Golden Age Auctions
There is sports memorabilia. There’s rare sports memorabilia. And then there is the Elder Wand: Tiger Woods’ uber-famous Scotty Cameron Newport 2 putter. The sleek, Titleist blade putter that has been in Tiger’s bag for all-but-one of his 15 major championships. And now, it belongs to someone else.
Well, not exactly. Tiger is still the owner of the original Elder Wand. He still uses it in competition regularly, steadily wearing out the sweet spot on the gorgeous, cherry-plumb blade. But he is not the owner of every Elder Wand.
Even a piece of equipment as reliable as Tiger’s famed putter is not infallible. For years, Tiger has kept backups close in case of emergency. And over time, those backups have begun to leak out into the public sphere.
This weekend, the newest of those backups went up for sale through Golden Age Golf, an auction house for historic golf memorabilia. The putter is a mirror image of Tiger’s famed putter and originates back to Tiger’s 2002 season — the year after the “Tiger Slam.” According to Golden Age Golf, Scotty Cameron only produced one or two of these “backup” putters per year, and it is believed that only around a half-dozen of them exist.
According to Ryan Carey, the founder of Golden Age Golf, the price tag on the real Elder Wand is somewhere in the mutiple millions. But there’s a healthy market for the backups, too, as collectors first learned in late 2020. It was then, almost a year ago, when a similar backup Elder Wand sold for a little more than $155,000, a massive sum for a backup piece of equipment.
The latest Elder Wand carries a unique artifact with it: a letter from Scotty Cameron specifying the putter was built for Tiger Woods. It made its way to Golden Age Golf by way of the Middle East, where it lived for the last two decades. By the end of the week, bidding on the 2002 putter had already risen $115,000 … and there was still more than a day of bidding left.

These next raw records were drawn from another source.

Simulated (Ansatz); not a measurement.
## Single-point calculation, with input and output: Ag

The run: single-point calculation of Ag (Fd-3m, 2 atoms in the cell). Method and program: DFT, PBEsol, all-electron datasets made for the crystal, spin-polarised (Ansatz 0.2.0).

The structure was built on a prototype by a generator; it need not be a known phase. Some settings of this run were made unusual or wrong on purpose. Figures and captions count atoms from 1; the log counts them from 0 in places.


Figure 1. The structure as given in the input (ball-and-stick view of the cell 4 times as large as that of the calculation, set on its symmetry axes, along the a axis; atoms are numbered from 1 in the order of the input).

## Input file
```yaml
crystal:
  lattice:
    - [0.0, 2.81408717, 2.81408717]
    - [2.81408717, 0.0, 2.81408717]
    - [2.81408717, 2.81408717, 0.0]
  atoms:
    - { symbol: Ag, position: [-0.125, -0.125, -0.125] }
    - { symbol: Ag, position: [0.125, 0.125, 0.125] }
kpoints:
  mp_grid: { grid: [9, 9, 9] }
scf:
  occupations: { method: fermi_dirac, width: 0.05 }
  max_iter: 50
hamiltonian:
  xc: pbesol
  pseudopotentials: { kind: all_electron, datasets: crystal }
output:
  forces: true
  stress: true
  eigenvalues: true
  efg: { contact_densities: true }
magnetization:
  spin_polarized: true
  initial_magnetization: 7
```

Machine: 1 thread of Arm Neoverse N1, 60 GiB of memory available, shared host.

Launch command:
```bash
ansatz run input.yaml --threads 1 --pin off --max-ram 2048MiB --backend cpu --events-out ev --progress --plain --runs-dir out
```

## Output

When the dust settled, the final pricetag of golf’s most famous putter blew away any prior expectations. The final number: $393,300, believed to be the most ever spent on a golf club.
It’s unlikely this will be the last we see of the Elder Wand in the collectors market. And if the current trends in memorabilia continue, Golden Age Golf says we could see a putter in a similar ilk sell for upward of $1 million.
A pretty penny for a very pretty putter … even if the three-putts aren’t.